|Tag(s):||African-Americans, Slavery, Women|
|Course:||“Civil War and Reconstruction,” Juniata College|
|Rating:||4.25 (4 votes)|
Sarah Frances Shaw Graves was born a slave in Missouri. She was interviewed in her later years as a part of the slave narratives taken when she was free. One story she related was of a Sunday when she attended a wedding for her master’s kinfolks. The bride walked into the church and someone kicked dust onto the bride’s dress, but it was not Graves. She, however, got blamed for it and the master’s wife whipped her. In reality, she believed that the master’s daughter, Puss, kicked the dust onto the bride’s dress. Nevertheless, she endured, “the worst whippin’ I ever got. The worst whippin’ in my whole life an’ I still got the marks on my body.” When they all got home, the master meant to whip her again. Graves remembered, “…I got mad, an’ told him it was a lie, an’ if Puss said I kicked dust on the white folks she was a DAMNED LYIN’ DEVIL.”[sic] He believed her and whipped Puss for lying to him. She commented that she never cursed because she is a good Methodist woman, but she did that day to save herself another whipping. She talks throughout the interview about her masters whipping her for things she did wrong and things she did not deserve to be whipped for. She even says at one point that her mama’s master, “…whipped his slaves for pastime.”
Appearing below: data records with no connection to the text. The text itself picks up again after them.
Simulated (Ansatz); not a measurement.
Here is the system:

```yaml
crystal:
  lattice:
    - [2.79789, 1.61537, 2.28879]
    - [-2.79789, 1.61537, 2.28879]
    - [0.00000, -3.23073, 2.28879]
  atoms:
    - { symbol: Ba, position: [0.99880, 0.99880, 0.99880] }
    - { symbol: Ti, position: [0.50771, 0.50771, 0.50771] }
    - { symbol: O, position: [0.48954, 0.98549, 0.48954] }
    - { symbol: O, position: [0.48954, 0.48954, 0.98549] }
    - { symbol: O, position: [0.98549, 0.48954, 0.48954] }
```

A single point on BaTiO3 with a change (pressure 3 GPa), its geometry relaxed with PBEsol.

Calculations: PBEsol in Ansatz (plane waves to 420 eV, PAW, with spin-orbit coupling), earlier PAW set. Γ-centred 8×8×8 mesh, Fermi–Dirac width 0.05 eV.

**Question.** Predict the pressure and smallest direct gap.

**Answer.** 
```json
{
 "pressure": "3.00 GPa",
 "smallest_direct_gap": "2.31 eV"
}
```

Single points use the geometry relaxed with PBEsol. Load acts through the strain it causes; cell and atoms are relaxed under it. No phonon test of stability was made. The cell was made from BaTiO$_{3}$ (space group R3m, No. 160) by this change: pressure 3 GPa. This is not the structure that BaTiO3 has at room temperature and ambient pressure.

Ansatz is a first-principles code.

As described in Roll Jordan, Roll: The World the Slaves Made, slaves were sometimes killed due to excessive whipping. Whipping was a way to break or correct slaves, but abolitionists described this action as inhumane. Slaveholders believed that whippings were better than capital punishment. Their defense was that, “civilized countries like Germany permitted young mine workers-mere boys- to be whipped.” They did not believe that whipping was a crime, and that if it was a crime, it was only minor one.
To find this information about Sarah Frances Shaw Graves and other former slaves, the Works Progress Administration (WPA), conducted interviews with former slaves. The interview was done in person at her home in Skidmore, Missouri. The WPA conducted their series, Born in Slavery: Slave Narratives from the Federal Writers’ Project. From 1936-1938, the WPA collected over 2,300 first person slave accounts and 500 black-and-white photographs of former slaves.